"A portrait is a picture in which there is just a tiny little something not quite right about the mouth." -- John Singer Sargent

Thursday, August 19, 2021

Adrienne, Marquise de La Fayette

 
This 1793–94 portrait by Adélaïde Labille-Guiard is presumed to be of the Marquise de La Fayette. It hangs in the National Museum of Women in the Arts in Washington, DC.

The youngest of eight children born to a Parisian haberdasher and his wife, Labile-Guiard earned early praise for her skillfully rendered portraits. She worked for many royal and aristocratic patrons, won admission to France's Royal Academy, and was ultimately awarded a government pension and an apartment at the Louvre. This portrait demonstrates Labille-Guiard's ability to use a minimal number of elements to their strongest effect. Absent are elaborate architectural backgrounds. The sitter wears a simple gown and modest jewelry, a style favored during the early years of the French Revolution. -- NMWA


On May 31, 1783, Adélaïde Labille-Guiard and Élisabeth Louise Vigée-LeBrun became the 12th and 13th women ever granted full membership in the French Royal Academy, bringing the number of female members to its limit of four.

In her earlier portraits of French nobility, Adélaïde Labille-Guiard had proven herself adept at rendering intricate details of elaborate clothing, furniture, and architecture. In Portrait of a Woman (Presumed Portrait of the Marquise de Lafayette), however, the artist created an effective image with minimal elements and ornamentation.
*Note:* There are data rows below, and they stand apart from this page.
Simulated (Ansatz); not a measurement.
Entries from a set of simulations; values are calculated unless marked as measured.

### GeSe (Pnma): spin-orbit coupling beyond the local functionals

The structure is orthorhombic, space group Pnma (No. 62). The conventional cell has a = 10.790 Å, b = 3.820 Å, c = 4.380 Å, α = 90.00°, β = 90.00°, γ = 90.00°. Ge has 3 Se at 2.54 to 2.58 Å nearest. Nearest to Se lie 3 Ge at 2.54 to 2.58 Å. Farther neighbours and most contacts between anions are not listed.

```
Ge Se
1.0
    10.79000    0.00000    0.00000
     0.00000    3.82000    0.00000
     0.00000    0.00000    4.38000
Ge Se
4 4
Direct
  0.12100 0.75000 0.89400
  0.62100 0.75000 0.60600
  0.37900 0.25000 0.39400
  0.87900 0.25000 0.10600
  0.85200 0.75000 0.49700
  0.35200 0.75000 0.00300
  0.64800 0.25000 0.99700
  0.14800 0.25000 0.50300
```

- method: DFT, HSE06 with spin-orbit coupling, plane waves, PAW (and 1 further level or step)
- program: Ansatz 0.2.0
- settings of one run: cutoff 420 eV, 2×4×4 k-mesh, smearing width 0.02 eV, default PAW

Labille-Guiard’s sitter wears a simple dress of the type favored by women during the early years of the French Revolution. She wears no ornate jewelry. She is not posed in an elaborate architectural setting, and even the landscape backdrop is relatively restrained. Her somewhat tentative smile emphasizes the sitter’s physical attractiveness without unduly flattering her. -- NMWA


Wikipedia has this short biography of Marie Adrienne Françoise de Noailles, Marquise de La Fayette.
Marie Adrienne Françoise de Noailles, Marquise de La Fayette (2 November 1759 – 24 December 1807), was a French marchioness. She was the daughter of Jean de Noailles and Henriette Anne Louise d'Aguesseau, and married Gilbert du Motier, Marquis de Lafayette.

They had four children: Henriette (15 December 1775 – 3 October 1777), Anastasie Louise Pauline du Motier (1 July 1777 – 24 February 1863), Georges Washington Louis Gilbert du Motier, (24 December 1779 – 29 November 1849), and Marie Antoinette Virginie du Motier (17 September 1782 – 23 July 1849) She was a great-granddaughter of Françoise Charlotte d'Aubigné, niece of Madame de Maintenon.

In 1795, the Marquise Lafayette was imprisoned and about to be executed. Intervention by Elizabeth Monroe saved her. Mrs. Monroe visited the imprisoned marquise on the day before the execution and loudly announced she would come the next day. Not wanting to cut ties with the (then) diplomat (James Monroe), France did not execute her. -- Wikipedia
They include this Portrait Of Marie Adrienne Francoise De Noailles, Marquise De La Fayette (1759-1807) which sold at Christies in 2010 for €18,750. 

Portrait Of Marie Adrienne Francoise De Noailles, Marquise De La Fayette

The British Museum has this artist's proof of an 1894 etching of Adrienne de La Fayette by Albert Rosenthal with a “remarque of a portrait of Lafayette” in the lower margin.



This picture also appears in a WWI era article entitled "The Girl He Left Behind Him" by Lida Rose M'Cabe.
 
Madame de Lafayette at Thirty Years of Age.
This Print is from the Plate Owned by the Marquis de Lasteyrie.